Guest opinion: Weighted GPA gives credit where it’s due

Robert Archer Special to The Spokesman-Review

What if you and a co-worker received the exact same public recognition from your employer even though the project you chose to tackle required more work, time and effort than your co-worker’s? You shortened your lunch breaks; he did not. You took work home at night; he did not. You came in to the office on the weekends; he did not.

You could have chosen an easier path, just as your co-worker did, but because of your inner sense of drive and responsibility, you wanted to accomplish something more, something bigger, something grander.

However, at the end of the project, you realized too late that the reward was the same for both of you. No more for you, no less for him.

Would you feel cheated? Would you be upset? Would you wonder what the advantage was in giving the extra time and effort to an employer who obviously didn’t care?

That scenario is taking place every year in Washington state high schools. Because Washington does not grant more numerical credit to grades achieved in Advanced Placement (AP) classes, many high school students are choosing to take less challenging classes to maintain their perfect 4.0 grade-point average (GPA), thereby assuring their places as co-valedictorians of their graduating classes.

(Before I go further, everyone should know that I wish to criticize the system, not the students.)

For those who are unfamiliar, the AP program contains nationally standardized curricula for 34 different subject areas, each of which is, according to the College Board Web site, “equivalent to a first-year college course.”

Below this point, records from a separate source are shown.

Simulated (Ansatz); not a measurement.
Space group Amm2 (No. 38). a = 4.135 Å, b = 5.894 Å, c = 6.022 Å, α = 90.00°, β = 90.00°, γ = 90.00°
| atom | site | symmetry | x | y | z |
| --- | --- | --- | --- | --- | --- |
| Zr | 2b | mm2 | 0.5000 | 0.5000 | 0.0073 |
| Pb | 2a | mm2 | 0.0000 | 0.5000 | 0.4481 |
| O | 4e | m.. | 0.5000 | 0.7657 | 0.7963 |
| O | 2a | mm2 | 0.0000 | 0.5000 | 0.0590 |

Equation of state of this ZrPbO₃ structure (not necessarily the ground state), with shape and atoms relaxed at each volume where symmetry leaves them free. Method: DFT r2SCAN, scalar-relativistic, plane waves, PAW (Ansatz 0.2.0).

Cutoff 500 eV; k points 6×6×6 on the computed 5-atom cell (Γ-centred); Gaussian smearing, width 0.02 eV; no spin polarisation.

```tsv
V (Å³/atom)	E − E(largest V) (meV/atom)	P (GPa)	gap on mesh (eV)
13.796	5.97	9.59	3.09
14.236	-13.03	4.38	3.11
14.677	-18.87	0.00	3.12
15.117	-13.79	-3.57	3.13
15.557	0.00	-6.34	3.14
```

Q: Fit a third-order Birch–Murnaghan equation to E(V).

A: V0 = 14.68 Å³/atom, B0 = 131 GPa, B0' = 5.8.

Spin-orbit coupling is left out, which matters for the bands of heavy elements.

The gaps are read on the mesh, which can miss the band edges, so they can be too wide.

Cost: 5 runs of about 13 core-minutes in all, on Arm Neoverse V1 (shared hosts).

AP teachers must be certified to teach these college-level courses, must have their syllabi audited and approved by the College Board, and must grade the high school students as a collegiate professor would. All in all, these courses are designed specifically for “motivated high school students” who wish to “study and learn at a higher level” than the regular high school curriculum would allow.

In fact, toward the end of each school year, these AP students take nationally standardized examinations to receive college credit in the chosen subject areas if they achieve passing grades.

Given these rigorous guidelines, and given the amount of extra time and work to which the students must commit, it seems categorically unfair that those students who choose to have Jewelry Design, Office Aide, Drama 1, and/or basic levels of core academic classes in their senior-year schedules can compete equally with AP students for the title of class valedictorian.

In order to offset this potential injustice, other states have implemented a weighted point system for all AP classes. In an AP class, an A would be worth 5 points (1 point more than regular high-school-level classes) in the traditional 4-point GPA scale; a B, 4 points; and a C, 3 points. This scale, which is presently not being used in the state of Washington, would both encourage more students to challenge themselves in high school and significantly shorten the lists of those receiving the title of valedictorian.

Don’t get me wrong. Obtaining a 4.0 cumulative GPA over the course of four years of study (straight A’s for semester grades) is absolutely commendable, no matter what classes are taken. In fact, high schools should still recognize all 4.0 GPAs at commencement exercises.

However, the lofty title of valedictorian should be reserved for those select few who rank highest academically in a graduating class; it seems to me that this recognition, therefore, should be attached to those who specifically choose to take more rigorous classes and still obtain straight A’s.

This year at Lewis and Clark High School in Spokane, there will be 14 co-valedictorians. Fourteen! Out of those 14, four students presently have four AP classes in their six-period-a-day schedules, and four have either one AP class or none. And on graduation day, they will all receive the same academic recognition.

But if the state of Washington were to grant five points for every A in an AP class, this list would be shortened to the more manageable and the more accurate number of four – those four seniors who decided to load up their schedules for their final year of high school.

Kudos to anyone who can achieve a 4.0, but extraordinary kudos to those who can achieve above a 4.0, a number that could be achievable if a weighted system were allowed in Washington.